Report cites Arizona as an ‘epicenter’ in Wells Fargo’s fake-accounts scandal
California and Arizona cited as having a ‘considerably higher’ number of unauthorized accounts per employee.
Russ Wiles , The Republic | azcentral.com
Arizona was one of two “epicenters,” along with the Los Angeles metro region, of Wells Fargo’s unauthorized-accounts scandal, according to an internal study released Monday.
The report, commissioned by the banking giant’s board, reviewed the improper and unethical sales practices that hurt customers, damaged Wells Fargo’s brand, led to millions of dollars in fines, pressured employees and caused other fallout, according to the study.
The 110-page report prepared by four of the bank’s independent directors and by independent law firm Shearman & Sterling cited a “distortion of the community bank’s sales culture and performance-management system, which, when combined with aggressive sales management, created pressure on employees to sell unwanted or unneeded products to customers and, in some cases, to open unauthorized accounts.”
The unauthorized bank products included checking accounts, savings accounts and credit cards and carried various fees.
California and Arizona had a “considerably higher” number of such accounts per employee compared with other areas of the country where the bank operates, the report said.
READ THE REPORT: Wells Fargo Sales Practices Investigation Report
Conboy’s role in scandal
Wells Fargo paid more than $185 million in fines to regulators, fired CEO John Stumpf and other senior executives, and in February dismissed four top managers in its community-bank division.
One of those managers was Pamela Conboy, the bank’s president in Arizona from 2007 to 2017.
According to the report, Conboy drove Arizona from last place among Wells Fargo’s community-banking markets in sales performance to first place within two years of becoming the regional president.
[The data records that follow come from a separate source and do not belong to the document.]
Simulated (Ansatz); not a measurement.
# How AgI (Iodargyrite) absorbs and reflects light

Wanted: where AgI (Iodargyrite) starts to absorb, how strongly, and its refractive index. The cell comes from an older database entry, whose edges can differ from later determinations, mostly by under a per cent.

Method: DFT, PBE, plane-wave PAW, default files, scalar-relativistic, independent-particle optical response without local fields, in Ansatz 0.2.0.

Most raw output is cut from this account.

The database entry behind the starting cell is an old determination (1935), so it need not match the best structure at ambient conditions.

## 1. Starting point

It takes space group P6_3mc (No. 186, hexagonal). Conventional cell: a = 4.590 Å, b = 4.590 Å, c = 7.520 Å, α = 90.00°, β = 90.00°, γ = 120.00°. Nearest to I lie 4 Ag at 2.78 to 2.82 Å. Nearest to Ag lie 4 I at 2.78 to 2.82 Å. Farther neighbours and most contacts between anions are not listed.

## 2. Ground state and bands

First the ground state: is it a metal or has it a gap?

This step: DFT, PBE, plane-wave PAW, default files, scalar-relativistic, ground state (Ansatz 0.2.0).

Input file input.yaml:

“Multiple witnesses stated that she did this through employing both effective and appropriate management techniques but also through intense sales pressure, such as a very heavy emphasis on rankings and sales performance,” according to the report.
For example, she conducted multiple daily phone calls to discuss sales reports, launched “rally” days to motivate employees and held “morning huddles” to discuss the prior day’s sales reports. Witnesses told Wells Fargo investigators that Conboy encouraged bankers to sell duplicate accounts regardless of customer need.
Conboy was held up as a model of success by Carrie Tolstedt, the ousted former head of Wells Fargo’s community bank division, and she was asked by Tolstedt to give a presentation at a bank leadership conference in 2010.
The report criticized Tolstedt and other senior executives for failing to pay sufficient attention “to the substantial risk to Wells Fargo’s brand and reputation” from improper and unethical sales practices and for “the potential for financial and other harm to customers.” Tolstedt and others also created a sales-focused atmosphere where employees could be fired or severely criticized by supervisors for failing to meet sales goals.
The result was a “relentless focus on sales, abbreviated training and high employee turnover,” the report said, adding that the bank was at times run more like a department store than a financial institution.
Problems with oversight, responsiveness
Wells Fargo’s decentralized model was partly inherited from Norwest, when the two banks merged in 1998, the report said. Other problems cited by investigators included a community-bank leadership that “resisted and impeded outside scrutiny or oversight” and a corporate CEO who was slow to investigate or critically challenge sales practices.
In response to its unauthorized-accounts scandal, Wells Fargo has replaced several key community-bank leaders, eliminated sales goals, reformed its incentive-compensation practices, split its CEO and chairman positions and created an Office of Ethics that reports to the board.
Stumpf, Tolstedt and several other senior executives have had to forfeit or otherwise surrender more than $180 million in combined compensation.
In compiling the report, the independent directors and Shearman & Sterling said they conducted 100 interviews and searched across 35 million documents.